Toretsk human rights activists claim that the level of drinking water supply remains low during emergencies. They say that although the town and regional authorities report they are delivering tonnes of water, this amount is not sufficient for everyone, and this water is technical not for drinking.
“There is another problem that they prefer not to talk about: all technical departments of the Water of Donbas company, engaged in water supply throughout the Donetsk region, in particular, engineers and technicians, are in the occupied territories. In the government-controlled territory, there is only the head office. That is, the entire Donetsk region is completely controlled by the occupying power. And who can control water quality? We are always concerned about a possibility that someone on the other side may intentionally contaminate the water, and people on our side will fail to notice it in time,” Yelets says.
After the January emergency, UHHRU human rights activists addressed several inquiries to local authorities asking them to explain when the situation with water supply would be resolved. “The first right we defend is the right to life. Therefore, the right to drinking water, which we are deprived of, is important. We ask why this happens,” Yelets insists.
Earlier, the answers to those inquiries indicated that a water supply system from Slovyansk via Kramatorsk would be built one day, on which it is necessary to spend UAH 5-6 billion, and there are no funds. An option of treatment of water from mines was also mentioned.
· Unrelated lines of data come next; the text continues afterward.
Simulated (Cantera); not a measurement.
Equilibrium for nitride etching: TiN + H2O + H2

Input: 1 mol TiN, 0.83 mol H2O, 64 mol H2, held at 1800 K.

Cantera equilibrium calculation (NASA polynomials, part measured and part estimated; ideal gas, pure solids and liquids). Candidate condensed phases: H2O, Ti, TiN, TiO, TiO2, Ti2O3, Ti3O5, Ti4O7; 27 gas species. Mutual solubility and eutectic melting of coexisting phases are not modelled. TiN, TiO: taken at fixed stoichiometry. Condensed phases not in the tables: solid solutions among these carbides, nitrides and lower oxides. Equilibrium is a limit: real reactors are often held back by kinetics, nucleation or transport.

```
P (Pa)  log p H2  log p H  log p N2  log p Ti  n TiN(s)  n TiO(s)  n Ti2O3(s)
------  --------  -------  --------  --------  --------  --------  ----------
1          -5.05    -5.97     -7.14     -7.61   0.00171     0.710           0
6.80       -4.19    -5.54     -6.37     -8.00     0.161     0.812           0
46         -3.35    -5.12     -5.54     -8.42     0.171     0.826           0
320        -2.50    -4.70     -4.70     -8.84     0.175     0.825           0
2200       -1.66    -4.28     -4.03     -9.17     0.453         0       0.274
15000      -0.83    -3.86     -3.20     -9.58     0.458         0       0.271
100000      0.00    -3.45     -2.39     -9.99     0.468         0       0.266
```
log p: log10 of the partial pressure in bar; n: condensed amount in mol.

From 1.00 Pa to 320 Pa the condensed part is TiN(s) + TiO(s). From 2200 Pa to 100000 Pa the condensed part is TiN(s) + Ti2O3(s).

“Now, the situation seems to get under way. Chairperson of the Donetsk Regional Military-Civil Administration Pavlo Kyrylenko said that a decision had been adopted to allocate funds for the preparation of project documentation for the construction of a filtration station. Earlier, we were told that it was dangerous to build such a station on the line of contact. We, the locals, have always been astonished at those statement because schools, kindergartens and new facilities are being built in the town. The documents are expected to be prepared by May, and the filtration station is to be built by the end of 2021. From then on, water for Toretsk will be filtered on the spot, not in Horlivka,” the human rights activist says, noting that, according to officials, about UAH 200 million needs to be found for the implementation of this project.